Welcome Back Bitcoin

The fun started last week when the PBOC devalued the CNY to the weakest level since March 2011. Obviously this was a warning shot fired at Grandma Yellen. She didn’t get the message and continued her hawkish rhetoric last Friday.

Fundamentals and Bitcoin don’t mix well. Given that China rules Bitcoin, Chinese monetary policy is always relevant. The massive Chinese debt bubble is talked about by every serious global macro investor. Choose the day, and some prominent hedge fund or money manager is sounding the alarm about a credit blowup of gargantuan proportions.

The expansion of the PBOC’s balance sheet is almost a fait accompli. The only question is when and how much will the PBOC allow the Yuan to devalue. After taking a 4 month break, the PBOC reasserted itself as the central bank to watch out for after the Fed.

Against the backdrop of the PBOC vs. the Fed currency war, Bitcoin received a major boost that only China could provide. The price touched a high of 3,988 CNY ($607) early this morning Asia time. Bitfinex reached $570. The China premium at times this weekend hovered near 10%.

It is not coincidental that the weekend after the PBOC sliced the CNY, Bitcoin surpassed its November 2015 high. The 2016 summer of global macro love is just beginning. Brexit, CNY devaluation, another Fed rate hike, the Greece melodrama; all of these events are contributing to an increase in uncertainty. Bitcoin and the digital currency space will thrive on this uncertainty over the next three months.

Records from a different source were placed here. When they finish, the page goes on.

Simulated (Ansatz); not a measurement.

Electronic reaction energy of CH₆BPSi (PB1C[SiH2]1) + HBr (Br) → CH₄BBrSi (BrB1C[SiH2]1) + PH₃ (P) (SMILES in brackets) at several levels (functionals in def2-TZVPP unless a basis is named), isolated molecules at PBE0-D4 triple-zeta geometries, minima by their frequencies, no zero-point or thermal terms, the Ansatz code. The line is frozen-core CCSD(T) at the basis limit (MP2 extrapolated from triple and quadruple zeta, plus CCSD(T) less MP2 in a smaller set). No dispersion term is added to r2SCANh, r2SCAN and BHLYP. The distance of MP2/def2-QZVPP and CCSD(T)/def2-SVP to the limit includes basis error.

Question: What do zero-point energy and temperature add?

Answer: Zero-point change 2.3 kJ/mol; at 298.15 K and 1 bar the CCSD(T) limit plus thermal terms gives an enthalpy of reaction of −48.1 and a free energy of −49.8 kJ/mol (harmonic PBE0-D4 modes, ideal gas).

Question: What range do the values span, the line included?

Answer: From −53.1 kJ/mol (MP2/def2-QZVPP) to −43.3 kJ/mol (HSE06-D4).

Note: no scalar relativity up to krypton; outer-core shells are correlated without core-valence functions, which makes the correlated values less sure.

Can’t stop, won’t stop. Today the PBOC continued the devaluation by whacking the yuan lower by another 0.50%. This weekend was the preamble. With banks in China and Europe open today, and tomorrow in the US, fresh fiat currency will look for a new home in Bitcoin. The buying pressure will fade quickly if the Fed gets the hint and walks back its hawkish rhetoric. However given the Fed generally will not rock the boat in the heat of the presidential election, the next meeting is do or die time for a rate hike.